The American Indian Institute for Innovation (AIII), which engages American Indian students from high school through college in a nurturing educational community with a rigorous Science, Technology, Engineering and Mathematics (STEM) curriculum, recently received a $50,000 grant from the Shakopee Mdewakantan Sioux Community (SMSC).
“This program is another opportunity to help our Indian youth learn important skills and further their education in these disciplines so that they can later return to help their own communities,” said SMSC Chairman Stanley R. Crooks in a press release.
The release points out that Native Americans are the most underrepresented minority group in the STEM fields, which is why the community donated the funds to AIII, which is focused on preparing students for careers in STEM fields.

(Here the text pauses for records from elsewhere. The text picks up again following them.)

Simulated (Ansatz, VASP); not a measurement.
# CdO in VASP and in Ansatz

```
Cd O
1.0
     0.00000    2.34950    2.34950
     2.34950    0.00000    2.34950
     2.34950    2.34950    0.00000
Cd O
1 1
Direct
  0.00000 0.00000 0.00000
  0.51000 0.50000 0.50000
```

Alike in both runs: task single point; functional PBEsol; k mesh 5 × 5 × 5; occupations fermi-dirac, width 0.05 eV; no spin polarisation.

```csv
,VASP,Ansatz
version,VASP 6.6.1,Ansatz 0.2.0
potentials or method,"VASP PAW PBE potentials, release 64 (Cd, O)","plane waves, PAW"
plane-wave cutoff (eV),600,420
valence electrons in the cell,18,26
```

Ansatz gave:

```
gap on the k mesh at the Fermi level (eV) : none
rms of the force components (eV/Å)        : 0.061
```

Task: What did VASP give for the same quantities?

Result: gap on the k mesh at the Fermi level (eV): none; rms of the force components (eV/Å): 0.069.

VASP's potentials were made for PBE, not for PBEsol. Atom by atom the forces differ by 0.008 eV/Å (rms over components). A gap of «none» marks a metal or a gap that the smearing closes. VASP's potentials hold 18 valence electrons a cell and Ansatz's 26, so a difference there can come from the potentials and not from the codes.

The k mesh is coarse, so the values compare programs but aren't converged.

According to the AIII website, about 170,000 Native Americans are enrolled in college, but between 1995 and 2004 the number of bachelor’s degrees in STEM fields barely increased, from 894 to 1,504. “This is equivalent to only two new graduates per year for each of the 562 federally recognized tribes,” the site states.
“The goal is to get more kids into natural resource and STEM careers with a sense of service and community. The grant from the SMSC will provide seed money to develop partnerships to empower American Indian students and families to prepare for and access opportunities for higher education. The goal is to improve the quality of life by graduating American Indian students who have a sense of service and responsibility to their tribal communities,” said Stacy Phelps, Chief Executive Officer and founder of AIII, in the release. Phelps is an enrolled member of the Sisseton-Wahpeton Oyate.
AIII provides tutoring and mentorship during the school year and college visits; nearly 5,000 have participated in AIII programs in South Dakota. With the SMSC grant, successful programs like Gear Up, a six-week summer pre-college enrichment program for reservation-based high school students, will be started in the Minnesota Dakota communities.
Gear Up began in 1992 and every participant graduated high school, 87 percent went on to higher education and 9 percent entered the military.
If the numbers don’t get students excited to succeed, then they should look at the example set by AIII’s chairman of the board, shuttle astronaut John B. Herrington (Choctaw), the first Native American to fly in space.